Energy transition

Can Direct Air Capture Deliver?

As money pours into the space, questions arise about whether the method of removing carbon from the atmosphere is the best investment.

Climeworks’ Orca DAC facility in Iceland came online in September 2021 and is 100% powered by an adjacent hydropower plant.
Climeworks’ Orca DAC facility in Iceland came online in September 2021 and is 100% powered by an adjacent hydropower plant.
Source: Climeworks.

Carbon removal is one, if not the, hottest topic in today’s battle over correcting the global course of climate change, and direct air capture (DAC) is the current darling of the carbon removal space.

DAC works to gather CO2 directly from the atmosphere with an engineered system, like how trees absorb CO2 for photosynthesis, only faster and with a smaller, but manmade, overall footprint.

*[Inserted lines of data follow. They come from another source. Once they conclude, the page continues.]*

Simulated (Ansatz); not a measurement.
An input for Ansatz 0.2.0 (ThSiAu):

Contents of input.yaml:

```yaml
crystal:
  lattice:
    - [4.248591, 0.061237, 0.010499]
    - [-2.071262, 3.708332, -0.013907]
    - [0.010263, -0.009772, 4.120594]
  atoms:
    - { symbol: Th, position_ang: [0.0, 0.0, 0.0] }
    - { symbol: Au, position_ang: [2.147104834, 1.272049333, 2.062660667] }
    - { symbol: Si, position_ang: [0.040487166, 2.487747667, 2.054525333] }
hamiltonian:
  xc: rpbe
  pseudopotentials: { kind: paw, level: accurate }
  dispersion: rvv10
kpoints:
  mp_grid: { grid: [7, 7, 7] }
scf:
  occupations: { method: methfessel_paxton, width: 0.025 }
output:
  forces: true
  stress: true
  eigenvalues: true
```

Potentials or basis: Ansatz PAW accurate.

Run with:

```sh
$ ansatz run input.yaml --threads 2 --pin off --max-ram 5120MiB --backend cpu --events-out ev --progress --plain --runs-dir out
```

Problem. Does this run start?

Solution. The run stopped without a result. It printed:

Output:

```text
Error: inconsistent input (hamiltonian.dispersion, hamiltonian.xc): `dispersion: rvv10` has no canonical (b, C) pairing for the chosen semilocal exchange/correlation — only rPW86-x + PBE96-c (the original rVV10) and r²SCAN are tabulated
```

Popular systems use chemical reactions to extract CO2 from the captured air. Once captured, the CO2 is compressed and stored in geological formations deep in the ground, or in some cases, used to produce low-carbon-intensity products like diesel or aviation fuel. The rest of the captured air is returned to the atmosphere.

The Biden administration has put its weight behind the expansion of DAC facilities in the US. The recent Inflation Reduction Act included tax credits for DAC CO2 as well as broadening the eligibility of qualified DAC facilities. It decreases the amount of CO2 capture requirements from 100,000 tonnes per year to just 1,000.

In addition, the US Department of Energy (DOE) recently awarded up to $1.2 billion for a pair of DAC facilities in Texas and Louisiana.